Ingo Molnar Sept. 15, 2023, 11:13 a.m. UTC | #4
* Peter Zijlstra <peterz@infradead.org> wrote:

> > > panic: Reenable preemption in WARN slowpath
> > > 
> > > Commit:
> > > 
> > >   5a5d7e9badd2 ("cpuidle: lib/bug: Disable rcu_is_watching() during WARN/BUG")
> > > 
> > > amended warn_slowpath_fmt() to disable preemption until the WARN splat
> > > has been emitted.
> > > 
> > > However the commit neglected to reenable preemption in the !fmt codepath,
> > > i.e. when a WARN splat is emitted without additional format string.
> > > 
> > > One consequence is that users may see more splats than intended.  E.g. a
> > > WARN splat emitted in a work item results in at least two extra splats:
> > > 
> > >   BUG: workqueue leaked lock or atomic
> > >   (emitted by process_one_work())
> > > 
> > >   BUG: scheduling while atomic
> > >   (emitted by worker_thread() -> schedule())
> > > 
> > > Ironically the point of the commit was to *avoid* extra splats. ;)
> > > 
> > > Fix it.
> > 
> > > diff --git a/kernel/panic.c b/kernel/panic.c
> > > index 07239d4..ffa037f 100644
> > > --- a/kernel/panic.c
> > > +++ b/kernel/panic.c
> > > @@ -697,6 +697,7 @@ void warn_slowpath_fmt(const char *file, int line, unsigned taint,
> > >  	if (!fmt) {
> > >  		__warn(file, line, __builtin_return_address(0), taint,
> > >  		       NULL, NULL);
> > > +		warn_rcu_exit(rcu);
> > >  		return;
> > 
> > BTW., one more thing we might want to consider here is to re-enable 
> > preemption in warn_rcu_exit() a bit more gently, without forcing a
> > pending reschedule, ie. preempt_enable_no_resched() or so?
> 
> nah, it's a warn, if that triggers you get to keep the pieces.

But but ... my overall point is that since we just WARN()ed, we are facing 
some sort of kernel bug, and scheduling policies are only a secondary 
concern, debuggability & getting the bug fixed is the primary concern.

So the scheduler should switch to a debugging-friendlier behavior:

  'Schedule tasks around as little as possible, to keep the debug output 
   tidy & to keep things working a bit better even if it's all broken 
   already'.

... or so. My suggestion was a small subset of that principle.

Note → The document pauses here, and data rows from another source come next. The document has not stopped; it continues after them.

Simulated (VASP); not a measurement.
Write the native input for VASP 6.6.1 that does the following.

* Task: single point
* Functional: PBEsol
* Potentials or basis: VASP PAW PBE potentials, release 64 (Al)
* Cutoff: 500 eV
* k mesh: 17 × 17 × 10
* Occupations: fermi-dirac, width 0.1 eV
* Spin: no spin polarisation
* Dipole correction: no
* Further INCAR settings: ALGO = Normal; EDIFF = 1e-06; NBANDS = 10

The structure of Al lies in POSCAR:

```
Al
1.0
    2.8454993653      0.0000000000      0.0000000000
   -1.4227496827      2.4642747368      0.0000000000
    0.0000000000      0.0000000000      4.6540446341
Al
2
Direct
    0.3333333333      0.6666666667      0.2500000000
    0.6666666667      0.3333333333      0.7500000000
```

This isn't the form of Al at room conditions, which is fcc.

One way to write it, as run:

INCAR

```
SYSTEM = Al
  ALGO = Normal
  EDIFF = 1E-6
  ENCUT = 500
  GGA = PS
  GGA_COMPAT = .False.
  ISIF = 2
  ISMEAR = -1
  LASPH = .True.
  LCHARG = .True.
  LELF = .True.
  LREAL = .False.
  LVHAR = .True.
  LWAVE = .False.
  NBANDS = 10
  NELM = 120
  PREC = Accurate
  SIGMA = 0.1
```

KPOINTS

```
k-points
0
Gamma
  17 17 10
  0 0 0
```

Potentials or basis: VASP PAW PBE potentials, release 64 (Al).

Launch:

> [...] Also preempt_enable_no_resched() isn't exported because its a 
> horribly dangerous function.

Special exception for RCU debugging only, or so - it's a core kernel 
facility after all.

No strong feelings either way though.

Thanks,

	Ingo
  

Patch

diff --git a/kernel/panic.c b/kernel/panic.c
index 07239d4..ffa037fa 100644
--- a/kernel/panic.c
+++ b/kernel/panic.c
@@ -697,6 +697,7 @@  void warn_slowpath_fmt(const char *file, int line, unsigned taint,
 	if (!fmt) {
 		__warn(file, line, __builtin_return_address(0), taint,
 		       NULL, NULL);
+		warn_rcu_exit(rcu);
 		return;
 	}